This is getting ridiculous.

Don’t celebrities know that in an era where there are hidden cameras capturing fast food employees licking their fingers, touching the hamburgers, then serving them, surely you will be held accountable for slurs made in front of reliable witnesses with equally reliable recording equipment.

I suppose not.

Radio host Don Imus is the latest to “spark a firestorm of controversy” for slurs recorded showing him using disparaging epithets.

After Isiah Washington, Mel Gibson and Michael Richards, Don is latest on the “Imus” apologize bandwagon.

Imus called the Rutgers women’s basketball team “nappy-headed hoes” (jokingly of course) during a game they lost to Tennessee. Radio producer Bernard McGuirk (who has not shouldered nearly as much blame but deserves to in my opinion), said it was “the Jigaboos vs. the Wannabees.” Are we laughing yet?

It led several African-American activists such as Rev. Jesse Jackson and Rev. Al Sharpton to demand the firing of Imus for the comments and are threatening boycotts.

If I have learned anything about protests it’s this: If the nature of your protest and the support behind you are less than the number of investor dollars at stake, it will probably fizzle out before it begins.

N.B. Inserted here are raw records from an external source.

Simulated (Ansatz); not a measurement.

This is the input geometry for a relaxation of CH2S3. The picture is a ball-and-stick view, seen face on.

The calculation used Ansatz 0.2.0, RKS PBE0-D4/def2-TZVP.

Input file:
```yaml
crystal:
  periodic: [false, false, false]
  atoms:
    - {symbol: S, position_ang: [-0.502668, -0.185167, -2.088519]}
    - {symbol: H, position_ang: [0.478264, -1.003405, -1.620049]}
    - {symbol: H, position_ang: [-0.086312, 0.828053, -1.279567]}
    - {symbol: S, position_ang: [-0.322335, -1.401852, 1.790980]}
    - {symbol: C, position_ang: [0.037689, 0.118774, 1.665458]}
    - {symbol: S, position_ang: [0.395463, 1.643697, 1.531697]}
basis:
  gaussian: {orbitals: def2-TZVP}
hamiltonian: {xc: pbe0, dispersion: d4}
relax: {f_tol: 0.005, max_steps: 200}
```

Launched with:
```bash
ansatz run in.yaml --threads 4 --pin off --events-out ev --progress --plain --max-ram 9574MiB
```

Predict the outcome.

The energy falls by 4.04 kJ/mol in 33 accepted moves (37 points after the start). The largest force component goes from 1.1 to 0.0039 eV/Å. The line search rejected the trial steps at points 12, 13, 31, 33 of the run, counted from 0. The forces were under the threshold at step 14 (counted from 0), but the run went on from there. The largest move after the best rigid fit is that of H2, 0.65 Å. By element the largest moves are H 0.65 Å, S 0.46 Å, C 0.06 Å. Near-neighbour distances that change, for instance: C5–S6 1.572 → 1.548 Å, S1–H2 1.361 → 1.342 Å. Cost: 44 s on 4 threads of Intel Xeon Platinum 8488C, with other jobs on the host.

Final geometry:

Look, for example, at 1983. Legendary sportscaster Howard Cosell was doing the play-by-play for a Monday Night Football game between the then-defending champion Washington Redskins and the Dallas Cowboys on ABC. Midway through the game, receiver Alvin Garrett was having a solid outing prompting Cosell to lament, “That little monkey sure does get loose doesn’t he?”

The comment, heard live on the air, triggered a similar controversy as protesters, ironically enough, like Rev. Jackson demanded he be fired. (Curiously, this was also one year shy of Jackson’s own racial slur controversy involving the Jewish community). Cosell claimed never to have made the comment, which videotape and 30 million viewers discredited. Later, Cosell offered a half-hearted apology although the protests continued-for a while.

In spite of it all, the sportcaster retained his job and was never seriously at risk of losing it. At the time, Cosell was one of the most profitable voices in sports, and no one was going to lose millions of dollars over a slur against African-Americans.

Imus went on Rev. Sharpton’s radio program apologizing for his comments saying, “The pressure to be funny on the air is pretty intense.” Which prompts the question: Who finds that funny? The largely white fanbase who probably feels he speaks for them? The “free speech” opponents of good taste-like brain-cell-impaired Howard Stern and the shock jocks who get paid to spit bile?

In the end, the controversy will fizzle away soon, and we will have blown another opportunity to use a celebrity racial tirade to prompt much-needed discussion about how we can call ourselves united against a so-called Middle Eastern menace yet still not be able to trust one another.

Perhaps Imus will think about that before he returns to work in two weeks.